First, going to keep plugging this. The esteemed James Grayson set up this forum based on my analytics post last Friday, and we need more voices to reach critical mass. If you haven’t already, have a look, post something, return, keep returning, and tell your nerdlinger friends.
Second, what is football analytics for?
This week, I’ve spent some time looking at some numbers—particularly Total Shots Ratio, a good, simple, predictive metric which measures a club’s ability to control the ball, and tends to indicate a team’s ability to win over the long term; and PDO, which assesses whether or not a club is performing above or below the general mean, whether due to luck or incredible skill—in order to make the case that it would be foolish in the extreme for Real Madrid to sack Jose Mourinho.

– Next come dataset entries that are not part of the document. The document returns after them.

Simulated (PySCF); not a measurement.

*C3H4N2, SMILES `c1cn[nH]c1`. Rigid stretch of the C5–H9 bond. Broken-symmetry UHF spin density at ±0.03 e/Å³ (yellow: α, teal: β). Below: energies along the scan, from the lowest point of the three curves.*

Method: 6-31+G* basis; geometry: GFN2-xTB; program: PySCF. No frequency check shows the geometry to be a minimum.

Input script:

In those pieces, I didn’t pay much attention to rumours of a poor relationship between RM president Florentino Perez or any individual instances of questionable ‘leadership’ from Mourinho, and perhaps more controversially, I didn’t discuss particular games or individual tactical mistakes Mourinho may or may not have made in particular matches that may or may not have led to a negative outcome.
It should be said that any or all of the above factors could, in theory, have a detrimental effect on the team’s ability to continue performing at a high standard over the long-term. At the very least though, Perez owes it to the club’s fans—particularly considering Mourinho’s phenomenal success rate at Madrid when faced with defeating one of the best club sides in footballing history—to make a clear case they would.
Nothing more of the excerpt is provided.